Päivi Räsänen, the Finnish politician at the centre of a years-long free speech battle, has submitted her testimony to the Canadian Senate Human Rights Committee as the country considers the controversial C-9 bill on “hate speech”.
C-9 has been criticised for weakening protections for free speech on religious questions. Those who make religious statements that might prove controversial will no longer be able to use the legal defence that they spoke in “good faith”.
Räsänen was subject to a seven-year legal process in her native Finland due to a tweet that quoted the Book of Romans on homosexuality, and a decades old pamphlet on sexual ethics. After three criminal trials and a number of acquittals, she was narrowly convicted under hate speech laws for her role in authoring and promoting the pamphlet.

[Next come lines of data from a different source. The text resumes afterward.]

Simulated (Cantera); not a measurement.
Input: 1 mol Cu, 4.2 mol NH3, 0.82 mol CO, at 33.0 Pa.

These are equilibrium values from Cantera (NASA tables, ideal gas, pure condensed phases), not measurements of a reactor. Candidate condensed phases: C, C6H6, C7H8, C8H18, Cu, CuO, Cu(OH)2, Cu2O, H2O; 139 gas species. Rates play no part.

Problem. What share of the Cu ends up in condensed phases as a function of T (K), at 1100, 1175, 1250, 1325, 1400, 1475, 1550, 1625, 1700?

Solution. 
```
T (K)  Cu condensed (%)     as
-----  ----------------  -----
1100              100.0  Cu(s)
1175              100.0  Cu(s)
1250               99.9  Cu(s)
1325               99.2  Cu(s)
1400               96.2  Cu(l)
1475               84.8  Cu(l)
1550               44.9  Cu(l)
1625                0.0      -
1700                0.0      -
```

She warned Canada that it should not follow Finland’s example.
“Censorship is one of the greatest existential threats to today’s democracies in Europe," she said.
"You do not need to agree with my beliefs to see the danger of criminalizing peaceful speech. When the state controls which ideas and beliefs may be expressed, democracy becomes fragile. My case reveals where this path can lead.
“My experience in Finland has shown me that laws which criminalize speech have a very real cost not only to individuals, but also society at large. They encourage law-abiding citizens to censor their speech, and deprive wider society of conversations of critical importance."
She added that even if she had been acquitted of all charges, the fact that she was prosecuted at all had a stifling effect on free speech. The process becomes the punishment and is enough to deter many from speaking their mind freely, she warned.
For around a decade Canada has sometimes hit the spotlight for its “woke” attempts to suppress freedom of speech.
In 2017 Canada passed bill C-16. The bill added "gender identity or expression" as prohibited grounds of discrimination to the Canadian Human Rights Act and amended the Criminal Code to include these in relevant hate speech and hate crime provisions.
It was opposition to this bill that made Jordan Peterson famous. Peterson argued that bill C-16 violated free speech not by prohibiting what a person could say, but by forcing them to say things they did not believe in, namely the preferred pronouns of transgender and “non-binary” people.